Q. You are the Creative Producer/Director for two ground-breaking, multimedia works featuring the NAC Orchestra this season: Dear Life and I Lost my Talk. How would you describe these works?
A. Dear Life is an autobiographical short story by Alice Munro. It’s a reflection on childhood and how roads not taken in youth haunt us in adulthood. This project transforms it into a multidisciplinary piece with music, film, spoken word and singing. I Lost my Talk is based on a poem by Mi’kmaq poet and elder Rita Joe. It was inspired by the time she spent in residential school when she feared she would lose her language, her culture, and the tradition of storytelling. It features a lush orchestral score by Canadian composer John Estacio, Guna and Rappahannock actor and playwright Monique Mojica performing the poem live onstage and a film directed by award-winng filmmaker Barbara Willis Sweete, featuring choreography by Santee Smith (Tekaronhiahkhwa) from the Kahnyen′kenaka Nation.
Q. To what extent is the new Music Director of the NAC Orchestra, Alexander Shelley, involved in these projects?

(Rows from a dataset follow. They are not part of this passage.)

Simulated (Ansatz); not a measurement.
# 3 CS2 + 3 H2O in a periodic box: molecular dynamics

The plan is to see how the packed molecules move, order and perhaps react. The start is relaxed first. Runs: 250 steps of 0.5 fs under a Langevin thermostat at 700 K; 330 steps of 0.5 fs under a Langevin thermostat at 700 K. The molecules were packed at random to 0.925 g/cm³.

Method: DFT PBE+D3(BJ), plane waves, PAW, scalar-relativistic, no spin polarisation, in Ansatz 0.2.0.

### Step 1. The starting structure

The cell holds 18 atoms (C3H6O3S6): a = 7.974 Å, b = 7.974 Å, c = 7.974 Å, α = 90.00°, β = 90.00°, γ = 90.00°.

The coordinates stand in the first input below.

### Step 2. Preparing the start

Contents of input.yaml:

A. I knew instantly when I met Alexander Shelley, that he is a visionary. It was his discovery of the poems and literature that inspired these projects.
Q. We understand that the creation of these works has benefited from a “workshop” process. How does this help?
A. Alexander Shelley and the musicians of the Orchestra have embraced this creative adventure. The workshops have allowed us to test the visuals with our production designers from Montreal’s Turbine Studio.
When I first heard the music for Dear Life performed at our rehearsal in July, it confirmed to me that this project belongs on the world stage.